Before I became a provost and dean of faculty, I taught Chinese history. This week, for several reasons, I have been thinking a lot about teaching China. I have been remembering with some sadness the extraordinary feeling of walking into a classroom knowing that for the next hour I would transport students into a new world. That kind of excitement is rare in the provost business.

This morning when I was walking my dog and thinking about what I might say today, I was struck with a devilish thought: I have a captive audience, so why not indulge myself by imparting a little Chinese history? So, here we go. There will be no exam at the end.

There was a great Chinese leader by the name of Mao Zedong who died in 1976. Some of you may have heard of Chairman Mao and the eccentricities and excesses of his later years most readily visible in a ten-year civil war-the Cultural Revolution-that rocked China. Mao's forte was not administration; it was revolution. Among many brilliant Chinese revolutionaries of the 1920s, 1930s and 1940s, Mao was the most brilliant.

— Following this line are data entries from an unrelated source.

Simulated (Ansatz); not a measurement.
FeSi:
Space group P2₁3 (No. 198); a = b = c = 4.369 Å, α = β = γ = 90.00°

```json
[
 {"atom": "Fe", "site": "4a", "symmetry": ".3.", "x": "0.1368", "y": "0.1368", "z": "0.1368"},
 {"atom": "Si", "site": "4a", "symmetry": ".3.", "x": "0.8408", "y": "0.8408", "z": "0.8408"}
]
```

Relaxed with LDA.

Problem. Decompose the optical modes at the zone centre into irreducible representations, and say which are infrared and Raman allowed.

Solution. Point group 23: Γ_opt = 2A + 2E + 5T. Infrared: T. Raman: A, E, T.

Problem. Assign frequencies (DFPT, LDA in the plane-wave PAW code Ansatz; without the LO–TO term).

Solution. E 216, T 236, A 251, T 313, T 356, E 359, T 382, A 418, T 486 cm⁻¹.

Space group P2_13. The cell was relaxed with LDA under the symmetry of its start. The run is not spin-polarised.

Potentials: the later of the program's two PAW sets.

He was the first to lead a war of "national liberation"-revolutions that combined Marxist ideology with patriotic fervor. In the late 1930s, Mao told the American journalist Edgar Snow that he was a Chinese first and a Marxist second. And that was, indeed, the way he led the revolution. By harnessing the discontent of the masses and appealing to their nationalism, Mao allied with the Nationalists under Chiang Kai-shek to defeat the Japanese occupiers in 1945. In 1949, he defeated Chiang Kai-shek himself and became leader of the new People's Republic of China.

Mao Zedong had an intuitive understanding of China and its people and an ability to integrate Marxist revolutionary ideology with the pragmatic demands of the disgruntled masses. A poet and scholar of Chinese history, he often sought to relay his message in terms even the most uneducated could understand. In some cases that meant turning to traditional folk tales.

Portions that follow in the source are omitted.